How to calculate MIPS from SPEC benchmark?

Josephine Chang

unread,

Apr 29, 1994, 7:30:13 PM4/29/94

to

Hi,

I found recently people use SPEC benchmarks to measure performance of
processors. Can anybody tell me how to transform SPEC to MIPS? Thanks.

Josephine Chang
ch...@pacific.usc.edu

John R. Mashey

unread,

Apr 29, 1994, 8:47:05 PM4/29/94

to

In article <2ps5a5$3...@pacific.usc.edu>, ch...@pacific.usc.edu (Josephine Chang) writes:
|> Hi,
|>
|> I found recently people use SPEC benchmarks to measure performance of
|> processors. Can anybody tell me how to transform SPEC to MIPS? Thanks.

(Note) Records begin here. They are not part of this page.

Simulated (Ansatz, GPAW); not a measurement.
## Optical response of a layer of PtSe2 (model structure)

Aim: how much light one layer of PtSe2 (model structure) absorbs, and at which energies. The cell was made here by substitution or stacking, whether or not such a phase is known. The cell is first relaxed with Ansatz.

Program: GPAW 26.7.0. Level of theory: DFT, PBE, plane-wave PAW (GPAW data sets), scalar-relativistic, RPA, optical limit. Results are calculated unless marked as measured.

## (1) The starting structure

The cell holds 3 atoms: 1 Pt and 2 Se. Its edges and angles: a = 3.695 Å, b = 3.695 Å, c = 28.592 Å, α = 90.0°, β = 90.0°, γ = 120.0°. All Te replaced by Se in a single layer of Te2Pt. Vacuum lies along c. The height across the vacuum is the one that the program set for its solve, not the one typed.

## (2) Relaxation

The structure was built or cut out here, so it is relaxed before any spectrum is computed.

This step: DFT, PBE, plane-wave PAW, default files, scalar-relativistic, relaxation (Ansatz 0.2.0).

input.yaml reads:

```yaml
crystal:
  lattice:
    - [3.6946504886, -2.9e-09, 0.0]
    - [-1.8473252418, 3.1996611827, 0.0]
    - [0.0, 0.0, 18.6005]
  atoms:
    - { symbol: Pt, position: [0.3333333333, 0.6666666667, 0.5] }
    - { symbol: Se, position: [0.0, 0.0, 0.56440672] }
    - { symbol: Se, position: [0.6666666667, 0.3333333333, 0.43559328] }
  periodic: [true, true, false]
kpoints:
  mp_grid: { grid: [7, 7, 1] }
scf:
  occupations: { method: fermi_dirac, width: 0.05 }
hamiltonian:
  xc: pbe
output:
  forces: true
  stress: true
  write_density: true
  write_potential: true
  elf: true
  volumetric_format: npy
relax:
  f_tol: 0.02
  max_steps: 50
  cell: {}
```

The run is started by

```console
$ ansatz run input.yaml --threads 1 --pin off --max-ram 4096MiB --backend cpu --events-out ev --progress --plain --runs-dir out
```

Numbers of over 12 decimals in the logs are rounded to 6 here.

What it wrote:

This is a meaningless question, unfortunately:
a) If you mean marekting-mips, there's no correlation.
b) If you mean VAX-mips ... well SPECint is vax-relatively, so of course
it correlates.
c) If you mean internal peak mips, there's a lot of variance.

ADVICE: don't ever use the unadorned term "mips" without saying what you
mean: it's really useless. SPECwas done to have something at least
a little better than mips-ratings.

-john mashey DISCLAIMER: <generic disclaimer, I speak for me only, etc>
UUCP: ma...@sgi.com
DDD: 415-390-3090 FAX: 415-967-8496
USPS: Silicon Graphics 6L-005, 2011 N. Shoreline Blvd, Mountain View, CA 94039-7311

David1008

unread,

May 2, 1994, 1:22:02 PM5/2/94

to

>In article <2ps5a5$3...@pacific.usc.edu>, ch...@pacific.usc.edu (Josephine
Chang) writes:

>|> I found recently people use SPEC benchmarks to measure performance of
>|> processors. Can anybody tell me how to transform SPEC to MIPS? Thanks.

And |In article <Cp1rI...@odin.corp.sgi.com>, ma...@mash.engr.sgi.com (John R.
Mashey) replies::

>This is a meaningless question, unfortunately:
>a) If you mean marekting-mips, there's no correlation.
>b) If you mean VAX-mips ... well SPECint is vax-relatively, so of course
>it correlates.
>c) If you mean internal peak mips, there's a lot of variance.

>ADVICE: don't ever use the unadorned term "mips" without saying what you
>mean: it's really useless. SPECwas done to have something at least
>a little better than mips-ratings.

Pardon my monologue, but I am tired of the old refrain that MIPs mean nothing
(admittedly this is not quite what John is saying but it creates the
opportunity...)

I think that Joesephine (please correct me if I am wrong) is looking for a map
from SpecInts to MIPs (which stands for Millions of Instructions Per second and
ought to mean that without elaboration!) for the more common processors in
common configurations. This is an empirical set of numbers and quite real. In
addition, it is quite useful to implementors who often are more interested in
the number of instructions of a particular machine configuration they can
expect per microsecond than some general purpose wiegthed benchmark. The
benchmark is useful to compare chips but the MIPs number is useful when you
have an existing application on an existing configuration, say a 25mz 960/CF
with so much cache, and so on, and you want to know the effect of using a
similar processor, say a PowerPC or a 960/HA in the next generation of a
product.

Bryan O'Sullivan

unread,

May 2, 1994, 3:40:05 PM5/2/94

to

davi...@aol.com (David1008) writes:

JRM> ADVICE: don't ever use the unadorned term "mips" without saying
JRM> what you mean: it's really useless. SPECwas done to have
JRM> something at least a little better than mips-ratings.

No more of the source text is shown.